In this instance, Kenney had good cause for complaint, as authors often have, yea, and managers too, when they are led into the payment of large sums in advance, upon expectations as unsubstantial as the visions conjured up by the magic wand of Prospero. Authors, actors, and managers, incessantly and alternately find fault with and condemn each other. The three estates contrive to produce discords, and live in a perpetual state of antagonism. This form of government is not peculiarly characteristic of the dramatic microcosm, but is equally typical of the larger world, of which the theatre presents a faithfully reflected miniature.

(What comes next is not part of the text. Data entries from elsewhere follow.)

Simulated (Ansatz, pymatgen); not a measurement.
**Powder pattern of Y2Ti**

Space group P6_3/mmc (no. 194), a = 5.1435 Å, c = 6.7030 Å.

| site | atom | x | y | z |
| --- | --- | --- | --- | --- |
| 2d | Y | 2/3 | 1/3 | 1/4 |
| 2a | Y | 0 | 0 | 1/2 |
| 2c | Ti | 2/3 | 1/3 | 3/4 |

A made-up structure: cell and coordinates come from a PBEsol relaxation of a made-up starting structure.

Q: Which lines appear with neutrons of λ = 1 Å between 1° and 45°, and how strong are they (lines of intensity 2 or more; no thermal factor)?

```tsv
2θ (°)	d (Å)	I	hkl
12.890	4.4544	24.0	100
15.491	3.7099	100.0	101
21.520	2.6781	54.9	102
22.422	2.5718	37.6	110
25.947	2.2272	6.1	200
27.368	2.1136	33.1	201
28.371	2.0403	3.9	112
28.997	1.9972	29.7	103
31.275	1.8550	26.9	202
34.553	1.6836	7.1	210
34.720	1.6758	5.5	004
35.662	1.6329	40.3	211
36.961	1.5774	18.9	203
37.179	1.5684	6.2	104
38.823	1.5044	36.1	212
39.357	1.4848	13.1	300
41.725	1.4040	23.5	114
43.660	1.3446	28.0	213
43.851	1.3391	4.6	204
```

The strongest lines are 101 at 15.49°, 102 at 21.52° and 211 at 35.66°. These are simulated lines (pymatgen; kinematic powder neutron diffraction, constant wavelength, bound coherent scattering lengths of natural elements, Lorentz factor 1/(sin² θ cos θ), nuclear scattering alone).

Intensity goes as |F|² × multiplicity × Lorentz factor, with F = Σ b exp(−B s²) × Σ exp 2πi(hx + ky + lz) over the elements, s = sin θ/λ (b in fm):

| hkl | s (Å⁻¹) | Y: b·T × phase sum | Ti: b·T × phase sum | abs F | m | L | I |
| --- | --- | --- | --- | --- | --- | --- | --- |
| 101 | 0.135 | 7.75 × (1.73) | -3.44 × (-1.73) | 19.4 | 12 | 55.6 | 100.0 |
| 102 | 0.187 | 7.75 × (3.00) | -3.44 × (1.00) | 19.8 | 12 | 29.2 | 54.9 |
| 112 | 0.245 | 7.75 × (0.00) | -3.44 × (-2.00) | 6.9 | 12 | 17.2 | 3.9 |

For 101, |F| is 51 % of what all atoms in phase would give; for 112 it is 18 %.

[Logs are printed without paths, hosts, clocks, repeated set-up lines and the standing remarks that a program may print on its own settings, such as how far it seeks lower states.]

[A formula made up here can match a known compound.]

During Madam Vestris's management of the Olympic, Kenney supplied her with three very lively, light pieces, Fighting by Proxy, Dancing for Life, and Not a Word. He also

assisted Bunn in A Good Looking Fellow, for Drury-lane, and wrote for the same theatre, The King's Seal, in conjunction with Mrs. Gore; and one of the many versions of Dominique the Possessed. A musical drama, called Hush! (a bad name, taken from a worse French one, Chut!) completely failed. Finding it so much inferior to what he expected, Kenney himself hissed loudly from the dress circle, where he had taken his post, and declared that he did not think he could have done anything so wretchedly bad. It is not often that an author is so disinterested.